Better tools for better forecasting

Access to high resolution satellite imagery and a wealth of information from increasingly sophisticated atmospheric numerical models have brought a significant improvement to our understanding of Antarctic meteorology over the past 10 years. However, communications limitations at Antarctic stations have required some novel solutions.

Australia’s Bureau of Meteorology routinely provides summer time meteorological support for operations out of Davis Station. Forecasting services cover station forecasts for both local and remote locations, support for shipping operations through Prydz Bay and aviation forecasting support for helicopter operations between Davis, Mawson and the Prince Charles Mountains.
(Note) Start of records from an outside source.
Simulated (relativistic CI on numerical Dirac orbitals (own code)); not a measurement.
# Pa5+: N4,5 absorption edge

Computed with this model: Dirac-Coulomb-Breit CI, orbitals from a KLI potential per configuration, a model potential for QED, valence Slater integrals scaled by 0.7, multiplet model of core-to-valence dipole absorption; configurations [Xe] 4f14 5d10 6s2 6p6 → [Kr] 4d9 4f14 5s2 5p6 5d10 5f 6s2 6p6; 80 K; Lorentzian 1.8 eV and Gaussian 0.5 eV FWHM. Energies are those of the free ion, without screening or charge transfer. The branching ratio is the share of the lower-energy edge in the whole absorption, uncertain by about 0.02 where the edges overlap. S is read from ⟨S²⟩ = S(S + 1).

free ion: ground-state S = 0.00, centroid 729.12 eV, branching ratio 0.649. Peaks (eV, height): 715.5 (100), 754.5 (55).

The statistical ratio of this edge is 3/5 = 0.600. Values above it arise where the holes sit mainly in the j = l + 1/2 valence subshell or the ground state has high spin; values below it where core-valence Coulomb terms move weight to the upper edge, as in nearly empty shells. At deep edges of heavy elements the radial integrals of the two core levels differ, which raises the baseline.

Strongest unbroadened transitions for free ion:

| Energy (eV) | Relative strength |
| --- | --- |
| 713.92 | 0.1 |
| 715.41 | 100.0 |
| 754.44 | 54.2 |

Davis meteorologists have very restricted access to imagery and modelling datasets because they must share the station’s low communication bandwidth with other users. The amount of meteorological data currently accessible to the Australian forecaster on a routine basis would simply swamp Antarctic stations’ ANARESAT links, so until better bandwidth if available some innovative thinking is called for:

  • While numerical model data is not sent to the station, the forecaster can interrogate it through the web and acquire snapshot images fairly quickly. The above figure shows a +24 hour numerical model forecast of infrared cloud cover signature over the Mawson-Davis area. A low pressure system is clearly evident to the northwest of Mawson, as is low cloud pushing into the Lambert Basin and Prince Charles Mountains region.
  • Being tested over the coming summer season is a system allowing email interrogation of the numerical model data to return terminal area and route forecasts for locations to be visited by helicopters.